Friday, April 30, 2010

Space - Time Consciousness in Japan

Since antiquity, natural philosophers have struggled to comprehend the nature of three tightly interconnected concepts: space, time, and motion. A proper understanding of motion, in particular, has been seen to be crucial for deciding questions about the natures of space and time, and their interconnections. Since the time of Newton and Leibniz, philosophers’ struggles to comprehend these concepts have often appeared to take the form of a dispute between absolute conceptions of space, time and motion, and relational conceptions.
Standford Encyclopedia of philosophy
http://plato.stanford.edu/entries/spacetime-theories/

One thing that first amazed me when I first met Japanese people, before I put a foot on Japan, was their tellings about their livings hours. Only to go to university, some of them would not hesitate going through 1h30 of train every morning and every evening, when it was not double. They would stay 6 hours at university, go to some club for the next 3 hours, and then do either some part time job or go out with their friends and catch the last train


(or not)

and go through all the way back. And to my horrified face, they would genuinly answer that they could not enjoy their life if they were not doing so.
I think this a very basic difference of time consciousness between occident, let's say France, and Japan. In Japan, as long as you have free time, you want to use it to do something "useful", either to have fun or to work. Which is basically the thing when you are a student: indeed, university students are mostly doing some part time jobs after university. But is it that they really need itto survive financially ? Most of them have their parents pay the tuition fees and Japan is not so much more expensive that France is. But this different way of occuping time makes you spend much more money. Of course it would be less expensive to study at home around 5 than to spend 500Y to find a place in a café to do some homework between end of class and start of shopping session (plus 500Y of transport fees). Time in Japan is all about packing, no space for absolute lazyness, that is to say doing nothing, at home.

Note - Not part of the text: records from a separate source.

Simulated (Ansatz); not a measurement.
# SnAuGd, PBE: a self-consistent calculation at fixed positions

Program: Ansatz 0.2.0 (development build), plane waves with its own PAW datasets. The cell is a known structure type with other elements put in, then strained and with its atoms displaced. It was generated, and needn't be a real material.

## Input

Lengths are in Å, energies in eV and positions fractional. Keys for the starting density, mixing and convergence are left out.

Space is also tightly related to that concept. Although I just said there is no room for lazyness, I actually think that what they loose on time freedom, they get it back in moving into space.
Trains are a major part of everyday life in Japan, most people could not say the kilometer distance Osaka - Kyoto, but no one ignores that you can use 3 different train companies, that the fastest in JR and the cheapest is Hankyuu.


Concretely, the hours spent in public transports stand for lazy times, or even study time. While their private time is reduced because they use their time with something else, time spent in travelling through space in trains have some private flavor. Even if you travel with someone, everyone is quiet, phone calls are prohibited, people fall asleep, look through the window, on the floor, use their mobile phones to eventually text back people they did not have time to so far... They use space as time.

1 comment:

  1. Concepts of space and time are certainly different in different cultures. You are to be commended for taking on such a complex theme. I think you need more text to fully explain what you are trying to say here because I am not quite getting it. Many of your generalizations seem to be based on limited experience (limited time in limited space?). I would be interested in a more straight forward comparison with France.